5.2 Academic Misconduct Regarding Programming
In a programming class like our class, there is sometimes a very fine line between ”cheating” and acceptable
and beneficial interaction between peers. Thus, it is very important that you fully understand what is and
what is not allowed in terms of collaboration with your classmates. We want to be 100% precise, so that
there can be no confusion.
The rule on collaboration and communication with your classmates is very simple: you cannot transmit
or receive code from or to anyone in the class in any way—visually (by showing someone your code),
electronically (by emailing, posting, or otherwise sending someone your code), verbally (by reading code to
someone) or in any other way we have not yet imagined. Any other collaboration is acceptable.

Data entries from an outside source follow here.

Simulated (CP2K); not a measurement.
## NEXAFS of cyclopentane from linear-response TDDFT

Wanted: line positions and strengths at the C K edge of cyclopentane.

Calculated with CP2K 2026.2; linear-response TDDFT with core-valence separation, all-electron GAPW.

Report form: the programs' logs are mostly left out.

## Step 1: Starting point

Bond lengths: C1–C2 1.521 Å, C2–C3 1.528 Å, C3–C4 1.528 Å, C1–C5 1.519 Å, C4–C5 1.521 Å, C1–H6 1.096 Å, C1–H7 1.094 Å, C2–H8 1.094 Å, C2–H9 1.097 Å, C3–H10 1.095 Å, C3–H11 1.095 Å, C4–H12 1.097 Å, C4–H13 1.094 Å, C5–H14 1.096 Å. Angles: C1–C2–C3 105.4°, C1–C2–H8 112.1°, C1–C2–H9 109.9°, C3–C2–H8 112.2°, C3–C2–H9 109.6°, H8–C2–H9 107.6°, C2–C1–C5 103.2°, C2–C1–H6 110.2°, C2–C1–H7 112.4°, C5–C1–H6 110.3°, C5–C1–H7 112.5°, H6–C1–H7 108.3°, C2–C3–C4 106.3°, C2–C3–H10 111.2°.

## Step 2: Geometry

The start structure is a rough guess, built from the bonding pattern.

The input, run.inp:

The rule on collaboration and communication with people who are not your classmates (or your TAs or
instructor) is also very simple: it is not allowed in any way, period. This disallows (for example) posting
any questions of any nature to programming forums such as StackOverflow. As far as going to the web and
using Google, we will apply the ”two line rule”. Go to any web page you like and do any search that you
like. But you cannot take more than two lines of code from an external resource and actually include it in
your assignment in any form. Note that changing variable names or otherwise transforming or obfuscating
code you found on the web does not render the ”two line rule” inapplicable. It is still a violation to obtain
more than two lines of code from an external resource and turn it in, whatever you do to those two lines after
you first obtain them.
Furthermore, you should cite your sources. Add a comment to your code that includes the URL(s) that
you consulted when constructing your solution. This turns out to be very helpful when you’re looking at
something you wrote a while ago and you need to remind yourself what you were thinking.
Create a single document that has results for all three tasks. For each task, copy and paste the result that
your last Spark job wrote to Amazon S3. Also for each task, for each Spark job you ran, include a screen
shot of the Spark History.
Figure 1: Screenshot of Spark History
Please zip up all of your code and your document (use .zip only, please!), or else attach each piece of
code as well as your document to your submission individually.
Please have the latest version of your code on the GitHub. Zip the files from GitHub and submit as your
latest version of assignment work to the Blackboard. We will consider the latest version on the Blackboard
but it should exactly match your code on the GitHub